While Seattle is an important city for Russian intelligence collection efforts domestically, its consulate’s profile has generally been quieter than San Francisco’s or New York’s, according to two former U.S. intelligence officials who asked to remain anonymous but have knowledge of Russian activities in these areas. But the closure of the consulate is noteworthy nonetheless: Along with the administration’s shuttering of the San Francisco consulate in 2017, Russia will now lack a diplomatic facility west of Houston, or any diplomatic presence on the West Coast for the first time since 1971. Russian intelligence officers—at least those under diplomatic cover—will no longer operate in easy proximity to America’s two great tech capitals. Indeed, at least in Seattle, suspected Russia spies have already been caught attempting to infiltrate local tech companies.

“Certainly, there were enough issues that were important to the Russians in Seattle—the naval bases, Microsoft, Boeing, Amazon,” says John Sipher, a former CIA officer who worked closely with the FBI on counterespionage issues. “There was always nervousness within the national security agencies that the sheer number of ethnic Russians in these industries was something the Russians could take advantage of. I don’t know if closing Seattle was a strategic choice; nonetheless, the concentration of high-tech and military resources makes it a sensible target.”
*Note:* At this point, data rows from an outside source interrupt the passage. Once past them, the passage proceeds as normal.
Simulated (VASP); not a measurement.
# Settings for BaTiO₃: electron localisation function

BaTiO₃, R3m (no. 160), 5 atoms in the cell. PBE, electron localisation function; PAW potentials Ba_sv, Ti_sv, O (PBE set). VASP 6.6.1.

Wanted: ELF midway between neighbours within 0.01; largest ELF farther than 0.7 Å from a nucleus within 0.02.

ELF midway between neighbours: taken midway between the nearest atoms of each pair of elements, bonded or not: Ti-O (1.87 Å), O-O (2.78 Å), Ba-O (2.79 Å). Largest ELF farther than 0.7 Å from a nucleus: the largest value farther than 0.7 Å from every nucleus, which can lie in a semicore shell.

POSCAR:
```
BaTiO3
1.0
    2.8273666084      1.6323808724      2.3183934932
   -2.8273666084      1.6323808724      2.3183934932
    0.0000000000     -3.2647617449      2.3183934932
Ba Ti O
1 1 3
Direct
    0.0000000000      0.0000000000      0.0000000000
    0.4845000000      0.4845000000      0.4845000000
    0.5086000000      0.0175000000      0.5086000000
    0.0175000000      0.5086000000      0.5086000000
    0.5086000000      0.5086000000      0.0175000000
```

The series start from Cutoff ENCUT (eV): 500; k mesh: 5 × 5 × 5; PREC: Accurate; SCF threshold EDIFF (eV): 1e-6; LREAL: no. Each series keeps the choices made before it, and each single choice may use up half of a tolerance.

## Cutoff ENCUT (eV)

After the closure of the Russian consulate in San Francisco, former senior U.S. intel officials told me that facility had, for decades, functioned as the primary hub for Russian intelligence-gathering in the Western United States. It featured key classified communications systems, and was a crucial collection center in Russia’s long-running effort to map out America’s fiber-optic cable network.

One of the two anonymous former intelligence officials I spoke with called Seattle a top-five U.S. city for Russian counterintelligence work, but a “smaller operation” than San Francisco. Seattle did not have the same type of communications facilities as San Francisco, the two former officials said. In fact, Russian diplomats used to regularly drive a van with protected diplomatic information from San Francisco to Seattle, said a second official, though the frequency of those trips decreased over time, when U.S. officials suspected the Russians had begun to move their communications to encrypted channels online.

Still, the Seattle area has some rich espionage targets. Firms like Boeing and Microsoft have long been of interest to Russian operatives, the former intel officials said. So have the many military bases in the area, including, pre-eminently, Naval Base Kitsap, located just across the Puget Sound from Seattle and home to eight nuclear-armed submarines. Administration officials have openly cited the Seattle consulate’s proximity to Boeing, and sensitive military bases, as reasons for its closure.

Because there is a seven-hour float from Kitsap to these nuclear-armed submarines’ dive point, the two former officials said, there are numerous opportunities to track the subs’ movements—a longstanding concern for U.S. intelligence and military officials. Knowing when a submarine is headed out to sea or how many submarines are running patrols at a given time, and potentially identifying new technologies on these vessels, are all valuable pieces of intelligence, these officials said. Moreover, U.S. intel officials have worried that in a worst-case-scenario—actual armed hostilities between the two countries—information gleaned from Russian operatives in the Pacific Northwest could be used to identify “choke points.” For instance, they might know the ideal places to fire a rocket-propelled grenade at a fishing boat in a narrow channel, which could prevent military vessels from deploying.

In the past, suspected intel operatives based at Russia’s Seattle consulate were observed engaging in the same sorts of behavior as their counterparts in San Francisco, the two former intel officials said, including tracking down potential fiber-optic nodes (as part of Russia’s long-term effort to map where data were being transferred), or Cold War-era intelligence-collection sites, in Northwestern forests. U.S. officials also believed Russian operatives were traveling to remote beaches in the area in order to “signal,” or cryptically transmit and receive data, with interlocutors offshore. (There was a specific beach in Oregon these individuals would favor, the two former officials said.)

More recently, however, these activities appeared to die down, these individuals said, an event one of the former intel officials attributes to Edward Snowden’s 2013 disclosures, which some in the intelligence community believe led Russia to overhaul its strategies for domestic intelligence-gathering. Generally, this person said, Seattle seemed like a “proving ground” for junior Russian intelligence officers, a place to send less-experienced operatives to acclimate them to the United States. After Snowden, U.S. intel officials started seeing more “travelers” in the Seattle area—suspected intelligence operatives working under both diplomatic and nonofficial cover—flying in remotely to meet with individuals, the two former officials said.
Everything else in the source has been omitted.